OUR DEMOCRACY'S NEW CLOTHES: When the moderators challenged some lunatic claims...

THURSDAY, SEPTEMBER 19, 2024

...a powerful empire fought back: When Candidates Kennedy and Nixon debated, they did so at the dawn of the modern political era.

In real time, Theodore White had a complaint—a complaint about the new shape of the public discourse as this new era came into being.

As we noted yesterday, this was the general shape of White's complaint:

White thought that Kennedy's initial statement about Quemoy and Matsu "was probably one of the sharpest and clearest responses to any question of the [four] debates." But the candidate had only been given two-and-a-half minutes to state his view about this central issue of the day.

In White's assessment, two-and-a-half minutes only permitted that well-versed candidate the chance to offer "a snatch of naked thought and a spatter of raw facts." 

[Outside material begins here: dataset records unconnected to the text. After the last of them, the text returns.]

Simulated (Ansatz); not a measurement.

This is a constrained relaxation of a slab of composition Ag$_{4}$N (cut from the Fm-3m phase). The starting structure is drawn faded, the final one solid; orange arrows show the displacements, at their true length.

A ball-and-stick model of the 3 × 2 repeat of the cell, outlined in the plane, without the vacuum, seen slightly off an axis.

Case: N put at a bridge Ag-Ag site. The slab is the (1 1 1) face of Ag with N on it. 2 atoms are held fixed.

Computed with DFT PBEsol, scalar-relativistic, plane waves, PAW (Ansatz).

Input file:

And then, things got even worse. 

One week later, on Columbus Day, Kennedy offered an "extraordinarily lucid half-hour speech on Quemoy and Matsu in New York." But when the candidate presented that speech, only three newspapers in the whole country published the full text of his lucid address!

Today, no newspaper would even dream of publishing some such text, not even in online editions. In White's assessment, the fact that only three newspapers had done so was a sign of how bad things had already become. 

In Tuesday's report, we posted the full text of Candidate Kennedy's statement in that second debate. It was only two-and-a-half minutes long, but it was crammed with detailed information and with references to the actions and the views of statesmen of the day.

In White's view, that statement by Kennedy in that debate barely scratched the surface of the candidate's relevant thinking and knowledge. Our question to you is this: 

Could Theodore White have imagined the day in which a major party nominee, in a televised presidential debate, would offered a statement like this as part of the two (2) minutes he had been allotted?

TRUMP (9/10/24):  ...We're a failing nation. And it happened three and a half years ago. And what, what's going on here, you're going to end up in World War III, just to go into another subject. 

What they have done to our country by allowing these millions and millions of people to come into our country—and look at what's happening to the towns all over the United States! And a lot of towns don't want to talk—not going to be Aurora or Springfield. A lot of towns don't want to talk about it because they're so embarrassed by it. 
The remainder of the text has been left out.